Sri Lanka is endowed with over 116 lagoons and estuaries along its coastline. These brackish water bodies serve to protect the island’s coastal regions and communities from extreme natural phenomena, while contributing to the country’s food security as well as providing means of livelihood to hundreds of lagoon-dependent coastal communities.
The Brackish Water Fisheries Management Unit of the Department of Fisheries and Aquatic Resources (DFAR) was established in December 2015 with the aim of governing Sri Lanka’s lagoons and estuaries to ensure sustainability of their natural resources as well as the livelihoods of families that subsist on such resources.

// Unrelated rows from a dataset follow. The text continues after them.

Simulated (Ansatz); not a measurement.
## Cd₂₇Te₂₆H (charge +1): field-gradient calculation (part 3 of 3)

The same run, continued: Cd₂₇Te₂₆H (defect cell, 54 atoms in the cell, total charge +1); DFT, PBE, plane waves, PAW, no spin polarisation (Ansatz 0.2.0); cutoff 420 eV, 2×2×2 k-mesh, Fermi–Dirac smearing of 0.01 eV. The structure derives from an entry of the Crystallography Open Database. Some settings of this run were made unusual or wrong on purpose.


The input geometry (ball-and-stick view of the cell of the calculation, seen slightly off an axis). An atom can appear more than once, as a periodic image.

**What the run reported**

Following a successful pilot project; Sustainable Lagoons and Livelihoods to establish site-specific collaborative governance systems in 18 selected lagoons in Sri Lanka, the BMU intends to replicate this system of co-governance in all brackish water bodies in the island. Collaborative governance entails facilitating collaboration between hierarchical and self-governance systems to ensure joint exercise of economic, political and administrative authority to responsibly utilize Sri Lanka’s lagoon and estuary ecosystems and resources. Collaborative governance of brackish water bodies, local people along with all other stakeholders take up the process of self-organizing that takes into consideration of “users and rulers together” in order for the preservation, protection, management and utilization of the unique ecology of each of these water bodies.